Summary: In dealing with others is treating them the same way we would want to be treated.
A Messiah of Fairness
Text: Matt. 7:1-6
1. Illustration: “To accept people is to be for them. It is to recognize that it is a very good thing that these people are alive, and to long for the best for them. It does not, of course mean to approve of everything they do. It means to continue to want what is best for their souls no matter what they do.” AND – after comparing the difference in the way Jesus and the teachers of the law dealt with the woman caught in adultery (they wanted to throw stones, he accepted her and said ‘go and sin no more) he writes; “Amazingly enough radical acceptance does what condemnation and judgmentalism and self-superiority could not do: produce a changed life…” - John Orteberg, ‘Everyone’s Normal…”
2. As I began to study this text in preparation for today two things occurred to me.
a. This topic brings out the preacher in all of us.
b. There is a fine line that we must walk between condemning and condoning.
3. In our text today Jesus teaches us that the secret in dealing with the topic of judgmentalism is fairness.
a. Fairness in our observation
b. Fairness in our intervention
c. Fairness in our reaction
4. Read Matt. 7:1-6
Proposition: In dealing with others is treating them the same way we would want to be treated.
Transition: First, we must use...
I. Fair Observation (1-2).
A. You Will Be Treated As You Treat Others
1. This text is one of the most misquoted and often misinterpreted Scriptures in all of the New Testament.
a. Those who are confronted with their sin will be quick to quote verse one of this text and say, "You’re not supposed to judge me."
b. Then there is a very popular theory today known as relativism, the idea that everything is relative and right and wrong is a matter of personal perspective. In other words, there are no absolutes.
c. Anyone who challenges that theory is labeled as being "judgmental."
d. However, in order to properly understand the meaning of this text we need to understand what Jesus meant when he said "do not judge."
2. He said, “Do not judge others, and you will not be judged."
a. The verb "judge" (krino) has a number of different nuances, depending on the context — ranging from ordinary discernment or evaluation, to judicial litigation, to bestowal of reward, to pronouncement of guilt, and to absolute determination of a person’s fate.
b. The latter two senses are in view here: Jesus warns his disciples against setting themselves over others and making a pronouncement of their guilt before God (Wilkins, NIV Application Commentary, New Testament: Matthew, 308).
c. The phrase "and you will not be judged" indicates that this sort of judging is not acceptable for a disciple of Jesus.

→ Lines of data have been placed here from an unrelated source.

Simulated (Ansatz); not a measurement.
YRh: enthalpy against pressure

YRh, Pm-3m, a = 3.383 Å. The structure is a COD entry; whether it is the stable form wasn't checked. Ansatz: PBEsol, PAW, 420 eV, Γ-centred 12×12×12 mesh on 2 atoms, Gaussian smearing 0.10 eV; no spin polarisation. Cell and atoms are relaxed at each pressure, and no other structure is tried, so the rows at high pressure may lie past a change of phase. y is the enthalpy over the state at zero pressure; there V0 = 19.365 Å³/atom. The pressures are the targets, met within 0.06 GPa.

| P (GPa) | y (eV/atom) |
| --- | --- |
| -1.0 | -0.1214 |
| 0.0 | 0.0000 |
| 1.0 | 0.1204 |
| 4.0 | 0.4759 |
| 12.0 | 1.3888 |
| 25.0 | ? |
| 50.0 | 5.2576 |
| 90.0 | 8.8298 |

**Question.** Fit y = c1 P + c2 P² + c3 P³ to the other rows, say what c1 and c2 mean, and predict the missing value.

3. This verse does not forbid judging of any kind, for the moral distinctions drawn in the Sermon on the Mount require that decisive judgments be made (Carson, Expositor’s Bible Commentary, The, Pradis CD-ROM:Matthew).
a. 1 Corinthians 5:12 (NLT)
It isn’t my responsibility to judge outsiders, but it certainly is your responsibility to judge those inside the church who are sinning.